If I were MD5 hashing string representations of integers, how high would I have to count before two of the hashes collide?
This problem (in generic case) is known as Birthday Paradox
The probability of collision in generic case can be computed easily. However, in your particular case, you have to actually compute (and store!) each MD5.
EDIT #Scott : not really. The Pigeonhole principle (being just a particular case of Birthday problem) would say that having 2^128 possible MD5 values, we surely will have a collision after 1 + 2^128 tries. The birthday paradox says that the probability of collision will be grater than 0.5 for about 2^70 MD5 values.
With these estimates for storage requirements, it's up to you to decide if the problem worth it. By me it does not.
Apparently, one can base a thesis on this very thing (or similar problems, anyway). I haven't read it, but maybe something in Stevens' thesis will help you (it's apparently linked from the Wikipedia article).
In a perfect world, to 1 + 2^128. But I doubt md5 is perfect, I cant give you a number but is guaranteed to be <= 1+ 2^128
Here is a scientific way to find out an estimate of how high you would have to count.

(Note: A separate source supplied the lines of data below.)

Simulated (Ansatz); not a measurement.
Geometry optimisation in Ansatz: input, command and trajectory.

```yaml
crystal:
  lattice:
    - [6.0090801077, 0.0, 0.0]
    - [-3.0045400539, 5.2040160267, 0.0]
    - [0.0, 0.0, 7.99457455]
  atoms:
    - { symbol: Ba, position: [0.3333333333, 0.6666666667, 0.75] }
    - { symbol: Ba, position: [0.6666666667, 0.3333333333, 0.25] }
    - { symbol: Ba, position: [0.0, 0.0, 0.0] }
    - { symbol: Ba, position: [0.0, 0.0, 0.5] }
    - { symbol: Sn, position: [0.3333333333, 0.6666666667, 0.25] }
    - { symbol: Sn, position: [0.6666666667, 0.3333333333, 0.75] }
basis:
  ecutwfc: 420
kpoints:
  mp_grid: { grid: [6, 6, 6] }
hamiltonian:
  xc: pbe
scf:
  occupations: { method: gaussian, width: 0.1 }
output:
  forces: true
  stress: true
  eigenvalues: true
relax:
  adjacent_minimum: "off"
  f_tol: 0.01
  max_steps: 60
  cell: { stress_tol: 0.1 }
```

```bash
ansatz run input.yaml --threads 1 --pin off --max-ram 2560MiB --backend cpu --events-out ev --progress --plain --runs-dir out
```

Make MD5 hash that is cut down to say 4 bits. Calculate that (make sure you calculate until you reach say 100 collisions so you get a good average)
Then make the same thing at 8 bits (again, wait for many collisions so you can calculate an average).
Do it again and again until you have averages for 4, 8, 12, 16 bits and then see if you can find a trend. Follow that trend up to 128 bits
You may want to xor all 128 bits to come up with your shorter version. Taking the first or last part may not be the best test.